Re: Index Skip Scan

On Wed, Jan 22, 2020 at 10:55 AM Peter Geoghegan <pg(at)bowt(dot)ie> wrote:
> On Tue, Jan 21, 2020 at 11:50 PM Floris Van Nee
> <florisvannee(at)optiver(dot)com> wrote:
> > As far as I know, a page split could happen at any random element in the page. One of the situations we could be left with is:
> > Leaf page 1 = [2,4]
> > Leaf page 2 = [5,6,8]
> > However, our scan is still pointing to leaf page 1. For non-skip scans this is not a problem, as we already read all matching elements in our local buffer and we'll return those. But the skip scan currently:
> > a) checks the lo-key of the page to see if the next prefix can be found on the leaf page 1
> > b) finds out that this is actually true
> > c) does a search on the page and returns value=4 (while it should have returned value=6)
> >
> > Peter, is my understanding about the btree internals correct so far?
>
> This is a good summary. This is the kind of scenario I had in mind
> when I expressed a general concern about "stopping between pages".
> Processing a whole page at a time is a crucial part of how
> _bt_readpage() currently deals with concurrent page splits.
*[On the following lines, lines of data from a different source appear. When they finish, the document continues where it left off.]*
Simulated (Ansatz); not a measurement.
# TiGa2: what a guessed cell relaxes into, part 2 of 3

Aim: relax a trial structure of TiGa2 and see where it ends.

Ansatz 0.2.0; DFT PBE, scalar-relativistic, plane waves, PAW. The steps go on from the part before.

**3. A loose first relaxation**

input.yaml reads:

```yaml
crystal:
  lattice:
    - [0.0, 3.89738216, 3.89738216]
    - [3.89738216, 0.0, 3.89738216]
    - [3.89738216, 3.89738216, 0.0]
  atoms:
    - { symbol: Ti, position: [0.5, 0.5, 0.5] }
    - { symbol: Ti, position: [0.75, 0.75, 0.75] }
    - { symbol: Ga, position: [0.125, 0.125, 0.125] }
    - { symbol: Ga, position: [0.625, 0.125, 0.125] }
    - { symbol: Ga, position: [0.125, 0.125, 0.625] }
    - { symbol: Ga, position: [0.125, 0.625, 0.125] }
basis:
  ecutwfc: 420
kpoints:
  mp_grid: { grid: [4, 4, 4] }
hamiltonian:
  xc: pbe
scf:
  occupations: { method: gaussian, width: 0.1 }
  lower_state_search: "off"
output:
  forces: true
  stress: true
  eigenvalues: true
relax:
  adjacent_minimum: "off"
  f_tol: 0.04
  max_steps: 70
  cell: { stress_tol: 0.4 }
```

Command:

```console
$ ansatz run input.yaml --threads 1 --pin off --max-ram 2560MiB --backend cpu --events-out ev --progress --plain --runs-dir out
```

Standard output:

I want to be clear about what it means that the page doesn't have a
"low key". Let us once again start with a very simple one leaf-page
btree containing four elements: leaf page 1 = [2,4,6,8] -- just like
in Floris' original page split scenario.

Let us also say that page 1 has a left sibling page -- page 0. Page 0
happens to have a high key with the integer value 0. So you could
*kind of* claim that the "low key" of page 1 is the integer value 0
(page 1 values must be > 0) -- *not* the integer value 2 (the
so-called "low key" here is neither > 2, nor >= 2). More formally, an
invariant exists that says that all values on page 1 must be
*strictly* greater than the integer value 0. However, this formal
invariant thing is hard or impossible to rely on when we actually
reach page 1 and want to know about its lower bound -- since there is
no "low key" pivot tuple on page 1 (we can only speak of a "low key"
as an abstract concept, or something that works transitively from the
parent -- there is only a physical high key pivot tuple on page 1
itself).

Suppose further that Page 0 is now empty, apart from its "all values
on page are <= 0" high key (page 0 must have had a few negative
integer values in its tuples at some point, but not anymore). VACUUM
will delete the page, *changing the effective low key* of Page 0 in
the process. The lower bound from the shared parent page will move
lower/left as a consequence of the deletion of page 0. nbtree page
deletion makes the "keyspace move right, not left". So the "conceptual
low key" of page 1 just went down from 0 to -5 (say), without there
being any practical way of a skip scan reading page 1 noticing the
change (the left sibling of page 0, page -1, has a high key of <= -5,
say).

Not only is it possible for somebody to insert the value 1 in page 1
-- now they can insert the value -3 or -4!

More concretely, the pivot tuple in the parent that originally pointed
to page 0 is still there -- all that page deletion changed about this
tuple is its downlink, which now points to page 1 instead or page 0.
Confusingly, page deletion removes the pivot tuple of the right
sibling page from the parent -- *not* the pivot tuple of the empty
page that gets deleted (in this case page 0) itself.

Note: this example ignores things like negative infinity values in
truncated pivot tuples, and the heap TID tiebreaker column -- in
reality this would look a bit different because of those factors.

See also: amcheck's bt_right_page_check_scankey() function, which has
a huge comment that reasons about a race involving page deletion. In
general, page deletion is by far the biggest source of complexity when
reasoning about the key space.
--
Peter Geoghegan